The Davis Cup defeat against South Korea has been a tough pill to swallow. Not least of all for the eleven players who made themselves unavailable for the tie with All India Tennis Association failing to strike a compromise and the media labelling them as 'rebels.'
was disappointing for me to stay away and watch India lose," said Vishnu Vardhan, one of India's top players.
"I thought I was in really good form leading up to the tie so it was sad to miss out."
The makeshift side that took on South Korea in New Delhi this weekend went down 1-4 to mark one of the gloomiest times in the country's sport.
For most, the biggest disappointment was that India had to suffer defeat against what was a beatable opposition had they played full-strength. It is a massive step back for India in Davis Cup since less that two years ago they were competing in the elite 16-team Davis Cup World group.
"Guys like Vishnu and Yuki (Bhambri) know their players. They have played (Ji-Sung) Nam (one of Korea's singles players) and (Suk-Young) Jeong and have beaten them in the past," said Divij Sharan.
"I don't know whether I would have been in the final squad, but all of us do want to represent the country."
Blow for Youngsters
The blow of going against the national tennis body could likely be felt more by the younger lot like Vardhan and Sharan, both of whom made their Davis Cup debut in the previous tie against New Zealand last September.

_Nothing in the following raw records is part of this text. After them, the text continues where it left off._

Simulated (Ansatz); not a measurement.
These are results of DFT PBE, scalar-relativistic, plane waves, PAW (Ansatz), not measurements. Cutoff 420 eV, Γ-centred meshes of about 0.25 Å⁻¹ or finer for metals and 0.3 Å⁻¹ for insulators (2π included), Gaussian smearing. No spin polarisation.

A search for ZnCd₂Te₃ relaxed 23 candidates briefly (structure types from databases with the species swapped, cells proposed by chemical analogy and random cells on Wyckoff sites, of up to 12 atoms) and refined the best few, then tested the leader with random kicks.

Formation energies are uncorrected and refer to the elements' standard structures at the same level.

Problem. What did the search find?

"It was supposed to be only a discussion between the AITA and the players. We never expected that it would go to this extent. We are not rebels. It was an unfortunate situation, but right now all the players are standing together. We are all on the same page and hope that the changes will be made," added Vardhan.
The players are hopeful that the independent committee, comprising of former Davis Cup captain Naresh Kumar, former Supreme Court judge, Justice Deepak Verma, and retired bureaucrat MC Gupta, are able to facilitate dialogue between the two parties.
Communication was the key element missing when the association and players first came at loggerheads.
Whether this panel will bridge that gap or serve as a quick-fix to the allusion of moving forward remains to be seen.